Political turmoil and civil unrest are surely among the first things that strike anyone looking at Nepal from the outside. I was no exception when I took up my new job of vice president for South Asia at the World Bank last month. Yet, I sense that this picture of uncertainty is incomplete without noting the progress that Nepal has made in the implementation of a wide range of reforms. What strikes me most is the resilience and resolve of Nepal's reform leaders amid all this turbulence.
Last year, we reported to our Board of Executive Directors that in spite of political turmoil, significant progress has been made over the past year or so in several areas, including the financial sector, public expenditure management, service delivery, the fight against corruption and donor coordination. We said a quiet governance revolution seems to have begun in Nepal. And we reported that these changes have met with strong public support and merit the fullest support of the World Bank Group.
In 1998, an independent evaluation was made of our mutual efforts in the 90s, and the verdict was pretty dismal. A Country Assistance Evaluation, carried out by the Operations and Evaluation Department of the World Bank, rated the outcomes as 'unsatisfactory' and sustainability as 'uncertain'. In other words, something was seriously flawed in our partnership.
We took these findings into account in preparing a Country Assistance Strategy for the period beginning 1999. Unless there were substantial improvements in governance and public service delivery, more financial assistance from the Bank would not be a solution to Nepal's problems. This is a theme that has since remained central to our policy dialogue in Nepal.
In late 2001, a multi-donor team carried out a review of development partnerships, with the objective of helping the wider community of Nepal's external partners reflect on past assistance efforts. The overriding message of the review was that the relationship between donors and Nepal was far from ideal. While aid had provided important contributions in isolated pockets, the review noted that without strong collaboration with national institutions, the sustainability of many programs remained uncertain.

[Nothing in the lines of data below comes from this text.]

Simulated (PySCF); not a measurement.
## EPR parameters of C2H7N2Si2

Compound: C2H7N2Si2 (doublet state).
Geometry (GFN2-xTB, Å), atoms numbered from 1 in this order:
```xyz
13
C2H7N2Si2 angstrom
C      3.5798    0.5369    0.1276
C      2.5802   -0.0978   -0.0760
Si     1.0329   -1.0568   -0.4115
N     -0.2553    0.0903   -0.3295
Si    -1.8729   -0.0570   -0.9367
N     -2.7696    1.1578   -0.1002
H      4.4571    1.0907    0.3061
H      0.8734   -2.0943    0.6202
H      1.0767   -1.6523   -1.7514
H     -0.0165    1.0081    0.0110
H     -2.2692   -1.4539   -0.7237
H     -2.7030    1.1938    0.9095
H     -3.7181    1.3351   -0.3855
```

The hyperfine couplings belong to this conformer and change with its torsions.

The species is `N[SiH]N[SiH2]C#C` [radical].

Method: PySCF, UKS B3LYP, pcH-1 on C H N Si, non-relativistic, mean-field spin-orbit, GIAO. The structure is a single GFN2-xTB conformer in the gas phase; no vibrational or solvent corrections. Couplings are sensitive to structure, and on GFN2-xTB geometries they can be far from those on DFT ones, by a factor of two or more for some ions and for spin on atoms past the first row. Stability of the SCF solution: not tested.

The review also noted a strong sense among Nepali civil society (including people previously in positions of authority) that Nepal's own national institutional capacity for development had eroded in large part due to increased donor activism. The review suggested that national actors need to take charge of their programs in order to reverse the situation. These findings were broadly consistent with issues raised by the government's own Foreign Aid Policy.
Nepal recently finalised a Poverty Reduction Strategy (PRS) which, among other things, seeks to correct the issues outlined above. The process of framing the Poverty Reduction Strategy and the Tenth Five Year Plan on which it is anchored, were highly participatory. The fact that the Nepali reform leaders could maintain this momentum in the face of political instability is in itself an impressive feat in consensus building.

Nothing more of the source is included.